Netflix CEO Thinks They Should Be Canceling More TV Shows

Photo: Netflix

If Netflix founder and CEO Reed Hastings gets his way, the streaming giant may soon become a bit more ruthless when it comes to canceling shows. While Netflix has heretofore been known for almost always renewing series for at least two seasons — the recent axing of The Get Down was the outlier — Hastings told CNBC on Wednesday that he thinks the service has had too many successful series of late. “Our hit ratio is way too high right now,” Hastings said. “So, we’ve canceled very few shows … I’m always pushing the content team: We have to take more risk; you have to try more crazy things. Because we should have a higher cancel rate overall.” It’s not that Hastings wants Netflix to purposely make shows that are unsuccessful, though. His logic: By taking big swings, “you get some winners that are just unbelievable winners, like 13 Reasons Why. It surprised us. It’s a great show, but we didn’t realize just how it would catch on.”

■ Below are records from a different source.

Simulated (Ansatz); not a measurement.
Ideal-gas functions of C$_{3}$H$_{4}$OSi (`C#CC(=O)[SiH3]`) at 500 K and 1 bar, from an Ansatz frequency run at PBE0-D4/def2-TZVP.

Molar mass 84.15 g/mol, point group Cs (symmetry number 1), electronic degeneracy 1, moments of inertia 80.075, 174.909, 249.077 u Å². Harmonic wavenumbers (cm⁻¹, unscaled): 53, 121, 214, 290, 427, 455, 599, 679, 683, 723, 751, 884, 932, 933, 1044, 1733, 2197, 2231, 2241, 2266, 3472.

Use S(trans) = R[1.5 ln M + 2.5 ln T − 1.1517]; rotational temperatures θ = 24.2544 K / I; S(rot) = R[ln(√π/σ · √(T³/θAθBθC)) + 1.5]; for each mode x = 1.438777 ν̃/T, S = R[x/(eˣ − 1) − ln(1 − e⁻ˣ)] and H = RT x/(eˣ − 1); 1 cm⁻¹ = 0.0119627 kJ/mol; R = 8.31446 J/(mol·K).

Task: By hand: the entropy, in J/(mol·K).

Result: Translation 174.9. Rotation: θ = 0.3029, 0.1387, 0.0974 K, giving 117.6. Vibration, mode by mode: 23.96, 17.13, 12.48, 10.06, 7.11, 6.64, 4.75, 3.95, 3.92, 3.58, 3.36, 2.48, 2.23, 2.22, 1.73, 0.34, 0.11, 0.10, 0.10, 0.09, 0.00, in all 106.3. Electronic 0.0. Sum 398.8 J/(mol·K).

Not surprisingly, Hastings refused to get specific about just how many people have watched 13 Reasons: The network famously doesn’t release detailed viewership data. CNBC anchor Julia Boorstin nonetheless pushed Hastings to back up his claim of having too many hits, noting that it’s hard for those who cover the service to figure out what’s working and what’s not. And in a bit of a surprise, Hastings offered a hint about how Netflix now determines success or failure. “You can tell when we cancel a show,” he said, essentially admitting that how many people watch a Netflix series is part of the formula the streamer uses to determine renewals. While Netflix has previously suggested that keeping and increasing subscriber counts were its most important metrics, Hastings on Wednesday seemed to say eyeballs mattered. “It’s a mix [of viewing and subscriber growth],” he said. “Mostly, it is how many people watch. But those are very connected.”

During the CNBC interview, Hastings also:

— Said Netflix will keep increasing its total spending on content, beyond the $6 billion it’ll invest this year. With Amazon, Hulu, and others stepping up their programming efforts, Hastings said Netflix would increase its spending “a lot. As we grow the membership base, we want to grow the content budget. There are so many great shows we don’t have yet.”

— Refused to directly answer a question about whether Netflix might have to hike its prices anytime soon. When asked whether a hike was likely, Hastings demurred: “What we have done is kept our base price $7.99. It has been eight years. He have moved the HD and the upper tiers. But the base tier has stayed the same price for eight years.”

— Admitted Amazon’s push into TV is “scary,” even if not a major threat to Netflix. “They’re awfully scary, I would say,” Hastings said. “I don’t know if they are the biggest [threat], but they are awfully scary … Everything Amazon does is just so amazing. It’s like they are trying to repeal the basic laws of business … So we are continuing to watch them.” That said, Amazon is “helping to grow the industry because they are investing in the content.” Hastings said what Netflix won’t try to do is to move into multiple businesses the way Amazon has. “If we try to out-Amazon Amazon, then that’s a losing battle. So what we have to do is be the specialty play. We are trying to be Starbucks, and they are trying to be Walmart.”